Is the contemporary art market cooling off? In the first six months of this year, buyer confidence in the contemporary art market has dropped by 24%, despite a 27% increase in contemporary auction sales, finds a new report from the analysis firm ArtTactic. The report suggests this drop is a reflection of broader concerns over economic and political uncertainty—Brexit and President Trump’s trade war with China are cited as major factors—and of fears that the current art market boom is unsustainable.
The trend seems to have rippled out to the fair. Speaking on The Art Newspaper podcast this week, editor-at-large Melanie Gerlis, said she felt “those big, gazillions of dollars, flying-off-the-booth sales on the first day don’t seem to have happened this year at Frieze London.”
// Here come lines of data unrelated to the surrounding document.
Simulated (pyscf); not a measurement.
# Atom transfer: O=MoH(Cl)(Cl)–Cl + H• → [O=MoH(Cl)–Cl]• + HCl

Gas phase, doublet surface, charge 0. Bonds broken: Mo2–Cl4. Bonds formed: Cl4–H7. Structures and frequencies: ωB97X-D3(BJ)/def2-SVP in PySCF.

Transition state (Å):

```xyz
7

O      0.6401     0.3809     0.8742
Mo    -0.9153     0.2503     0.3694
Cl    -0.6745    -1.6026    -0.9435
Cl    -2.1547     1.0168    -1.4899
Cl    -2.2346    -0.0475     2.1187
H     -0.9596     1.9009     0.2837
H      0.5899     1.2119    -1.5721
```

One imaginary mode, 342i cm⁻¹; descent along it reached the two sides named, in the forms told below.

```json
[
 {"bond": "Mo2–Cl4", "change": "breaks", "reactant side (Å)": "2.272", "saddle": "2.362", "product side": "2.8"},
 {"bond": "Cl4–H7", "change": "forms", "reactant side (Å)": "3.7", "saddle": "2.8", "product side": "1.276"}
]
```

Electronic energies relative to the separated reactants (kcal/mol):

Meanwhile at Christie’s, a painting by Gerhard Richter (est £12m-£18m) and sculpture by Jeff Koons (est £10m-£15m) failed to sell at the post-war and contemporary art evening sale on Thursday night.
Speaking to The Art Newspaper after the sale, the US-based art advisor Lisa Schiff said: “I think it’s a good thing for the market to adjust a bit—the art market doesn’t just go up. But, in general, I think it’s really healthy at the moment.”
At Frieze, Schiff did “a lot of business”. Works she bought for her clients included Alice Neel’s portrait of Harold Dyke (1971) which had an asking price of around $800,000 (plus VAT) with Galerie Xavier Hufkens and Alex Katz’s Coca-Cola Girl 12 (2018) from Galerie Thaddeus Ropac.